Lourett Russell Grant (/ˈlɔːrɛt/) is a singer, model, and dancer. She co-wrote and performed the disco hit Hot to Trot and was a fixture in the dance music scene throughout the 1980s.

Early life[edit]

Grant was born in New York to a family of Greek lineage dating back to Philippides of Paiania, an aristocratic statesman of ancient Athens.[1] Grant's mother was a beauty queen who won the national pageant[1] sponsored by the Greek-American Progressive Association (GAPA).[2]

Career[edit]

Grant's career as a singer solidified once she met Silvio Tancredi in New York City in 1978. The son of the consular agent at the Italian consulate in New York City,[3] Tancredi was a musician-turned-record producer who had been contracted to Atlantic Records by Ahmet Ertegün, the company's co-founder. Tancredi had produced Yellow Fever[4] by Herbie Mann and Stairway to Love by the disco group Wonder Band.[5]

Tancredi championed Grant's music career, wanting to make her the "Dance Music Star for the 80s."[6] Together, they wrote and produced Grant's hit electro-rock-disco[7] twelve-inch single, Hot to Trot, co-written by Jeffrey (Jeff) Schoen.[8] Grant and Tancredi co-founded Northcott Productions Ltd.[9] and the custom record label Alverez Records Ltd.[10] to produce, manufacture, and distribute the recording. Later, the recording would be picked up by WEA International and Quality Records for international distribution.[11]

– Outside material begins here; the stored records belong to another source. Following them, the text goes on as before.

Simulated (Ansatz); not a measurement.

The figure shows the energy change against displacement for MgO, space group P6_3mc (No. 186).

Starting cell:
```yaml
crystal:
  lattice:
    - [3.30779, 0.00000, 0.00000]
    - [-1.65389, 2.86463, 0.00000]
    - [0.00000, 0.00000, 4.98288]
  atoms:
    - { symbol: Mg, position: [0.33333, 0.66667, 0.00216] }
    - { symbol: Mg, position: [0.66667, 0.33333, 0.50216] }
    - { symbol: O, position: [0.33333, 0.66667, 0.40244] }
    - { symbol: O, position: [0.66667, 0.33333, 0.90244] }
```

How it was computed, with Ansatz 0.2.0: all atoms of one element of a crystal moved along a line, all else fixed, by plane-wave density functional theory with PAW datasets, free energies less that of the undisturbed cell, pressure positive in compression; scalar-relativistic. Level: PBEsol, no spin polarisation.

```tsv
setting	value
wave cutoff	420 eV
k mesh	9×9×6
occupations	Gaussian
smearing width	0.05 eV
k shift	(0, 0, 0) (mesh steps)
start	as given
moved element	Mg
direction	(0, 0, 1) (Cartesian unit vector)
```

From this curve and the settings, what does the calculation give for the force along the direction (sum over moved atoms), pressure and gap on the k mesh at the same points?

Grant's vocal performance was described as "impassioned," "hot," and "emotionally plaintive."[6][12] The vocals were accompanied by "Italo bleeps and spare rhodes chords,"[13] driven by a digital Synclavier rhythm along with a pulsating bass guitar riff and an overlay of hard-hitting percussion that builds into a powerful crescendo.[11] The mix on the A-side enhanced the dance club experience, featuring the sound of gallops that panned across the dance floor.[14] The mix on the B-side was distinctly different;[12] it omitted the gallops and was intensified on the high and low ends to make for more memorable radio play.[11] To underscore the image, Grant dressed in black leather jeans, a cowboy hat, and gun holsters when she performed to promote the recording.[14][15]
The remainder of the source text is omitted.